Look at this silly function:
$ cat small.c
unsigned f(unsigned a, unsigned *p) {
unsigned x = a/4;
p[0] = x;
p[1] = x+x;
return p[1] - 2*p[0];
}
GCC turns this into straightforward code and figures out the 0 return value:
shrl $2, %edi
movl %edi, (%rsi)
addl %edi, %edi
movl %edi, 4(%rsi)
movl $0, %eax
ret
LLVM optimizes the code:
$ clang -O -S -o- small.c -emit-llvm
define i32 @f(i32 %a, i32* nocapture %p) nounwind uwtable ssp {
entry:
%div = lshr i32 %a, 2
store i32 %div, i32* %p, align 4, !tbaa !0
%0 = lshr i32 %a, 1
%add = and i32 %0, 2147483646
%arrayidx1 = getelementptr inbounds i32* %p, i64 1
store i32 %add, i32* %arrayidx1, align 4, !tbaa !0
%1 = lshr i32 %a, 1
%mul = and i32 %1, 2147483646
%sub = sub i32 %add, %mul
ret i32 %sub
}
InstCombine has obfuscated 'x+x' so badly that it can't even recognize it itself. DAGCombine will eventually untangle the mess and figure out that the return value is 0, but that is too late. The loop optimization passes and scalar evolution don't get to see the simple 'x' and '2*x' expressions.

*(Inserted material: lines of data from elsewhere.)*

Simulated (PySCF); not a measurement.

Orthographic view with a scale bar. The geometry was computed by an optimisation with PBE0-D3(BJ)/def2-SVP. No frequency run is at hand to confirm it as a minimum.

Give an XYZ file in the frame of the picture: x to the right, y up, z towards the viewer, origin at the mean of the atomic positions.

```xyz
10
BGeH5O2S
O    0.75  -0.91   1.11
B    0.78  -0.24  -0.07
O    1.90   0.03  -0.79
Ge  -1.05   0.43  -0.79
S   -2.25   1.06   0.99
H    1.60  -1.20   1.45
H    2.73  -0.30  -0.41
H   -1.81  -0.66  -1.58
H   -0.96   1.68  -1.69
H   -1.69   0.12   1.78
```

The problem is these transformations in InstCombineShifts.cpp:
// If we have ((X >>? C) << C), turn this into X & (-1 << C).
// (X >>? C1) << C2 --> X << (C2-C1) & (-1 << C2)
// (X >>? C1) << C2 --> X >>? (C1-C2) & (-1 << C2)
The shl instruction is just as much arithmetic as it is a bitwise logical instruction. It is used as the canonical form for x+x, 4*x etc. The transforms above turn an arithmetic expression into a purely logical expression, and it is very hard to recover the original arithmetic expression.
Disabling the transformations produces the straightforward:
define i32 @f(i32 %a, i32* nocapture %p) nounwind uwtable ssp {
entry:
%div = lshr i32 %a, 2
store i32 %div, i32* %p, align 4, !tbaa !0
%add = shl nuw nsw i32 %div, 1
%arrayidx1 = getelementptr inbounds i32* %p, i64 1
store i32 %add, i32* %arrayidx1, align 4, !tbaa !0
ret i32 0
}
The problem is not so much figuring out the 0 return value. The problem is that the 'canonical form' produced by InstCombine is hiding trivial arithmetic expressions like 'x+x' from scalar evolution.
I am not sure how best to fix this. If possible, InstCombine's canonicalization shouldn't hide arithmetic progressions behind bit masks. At least, it seems these transformations should be disabled unless (X >> C).hasOneUse(). They aren't exactly optimizations.
This:
%div = lshr i32 %a, 2
store i32 %div, i32* %p, align 4, !tbaa !0
%add = shl nuw nsw i32 %div, 1
is better than this:
%div = lshr i32 %a, 2
store i32 %div, i32* %p, align 4, !tbaa !0
%0 = lshr i32 %a, 1
%add = and i32 %0, 2147483646
/jakob